Friday, June 24, 2011

French Fridays with Dorie - Burrata, Tomato and Roasted Strawberry Salad

Strawberries are the angels of the earth,
innocent and sweet with green leafy wings reaching heavenward.
~Terri Guillemets


My participation with French Fridays with Dorie this month has not been up to snuff, but I'm ready to jump back in the game. I skipped Week One's Warm Weather Vegetable Pot au Feu, in favor of a Summer Salmon, Arugula and Couscous Salad, and Week Three's Roasted Rhubarb. I did make a go of Week Two's Cola and Jam Spareribs, but was rather disappointed. Despite buying two slabs of tender baby back ribs, the Chinese five spice powder, ginger, apricot preserves and can of Coke for the basting sauce didn't float my boat. In Dorie's defense, that was also the Sunday my Dooley-dog got sick, and we were off to the vet emergency room just as the ribs came out of the oven.

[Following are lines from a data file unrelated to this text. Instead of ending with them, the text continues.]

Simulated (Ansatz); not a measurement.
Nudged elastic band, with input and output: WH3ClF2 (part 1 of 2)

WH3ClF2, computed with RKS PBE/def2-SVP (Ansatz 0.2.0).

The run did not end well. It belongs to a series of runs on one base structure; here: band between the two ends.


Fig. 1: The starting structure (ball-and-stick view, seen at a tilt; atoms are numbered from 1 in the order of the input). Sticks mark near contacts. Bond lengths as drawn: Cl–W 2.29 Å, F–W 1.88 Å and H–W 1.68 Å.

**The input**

I'm looking forward to some interesting recipes scheduled for July, like Salmon and Tomatoes en Papillote and Coconut Lemongrass-braised Pork. If I can find my way around my new kitchen, you'll see a few more FFwD posts in July.

I actually made this week's Mozzarella, Tomato and Strawberry Salad almost a month ago,  for Concert in the Park, along with Cherries as Olives. Both were fine additions to the gourmet spread put out by our culinary gurus for the first summer concert of the season. I put a little twist on the salad by roasting the strawberries, and used luscious, creamy burrata.


Roasted Strawberries
Adapted from Super Natural Every Day: Well-loved Recipes from My Natural Foods Kitchen
via Leite’s Culinaria
Makes about 2 cups

2 pints small to medium strawberries, hulled
1 tablespoon maple syrup
2 tablespoons extra-virgin olive oil
1/2 teaspoon fine-grain sea salt
2 tablespoons tawny or ruby port
1 teaspoon balsamic vinegar
Freshly cracked pink peppercorns

Preheat the oven to 350°F, with the oven rack adjusted to the middle position.

Line a rimmed baking sheet with parchment paper.

Cut the strawberries in half or in quarters, depending on size. In a large bowl, whisk together the maple syrup, olive oil, and salt. Add the strawberries and toss very gently to coat. Arrange the strawberries in a single layer on the prepared baking sheet.

Roast just long enough for the juices to thicken, but not long enough for the juices to burn, 20 to 30 minutes.

Transfer the roasted strawberries and juices while still warm from the pan into a bowl. Drizzle with port and balsamic vinegar, and gently combine. Use immediately or let cool and refrigerate for up to several days.

To complete the salad, gently combine the roasted strawberries with about 16 grape tomatoes, halved. If you are not using roasted strawberries, Dorie's recipe uses about 16 small strawberries, hulled, and halved, and 16 grape or cherry tomatoes, halved. She then seasons the strawberries-tomato mixture with fleur de sel, freshly ground pepper and a few drops of extra-virgin olive oil. Serve family style, by placing about a 1/2 pound of burrata on the platter, with the strawberry-tomato salad on the side, and garnish with basil chiffonade, a drizzle of olive oil, and crushed pink peppercorns. Lightly toasted baguette slices complete this summery and colorful picnic-in-the-park platter.


French Fridays with Dorie is an online cooking group, with over 2,000 members, dedicated to Dorie Greenspan‘s newest book, Around My French Table: More Than 300 Recipes from My Home to Yours.  As members of the group, we have purchased the cookbook and cook along as much as we can. There is a new recipe each week, and we post about that recipe on Friday. We are asked to refrain from posting the actual recipes on our blog. The book is filled with stunning photography, and personal stories about each recipe, which makes it that much more intriguing. I highly recommend adding it to your cookbook collection if you haven't already!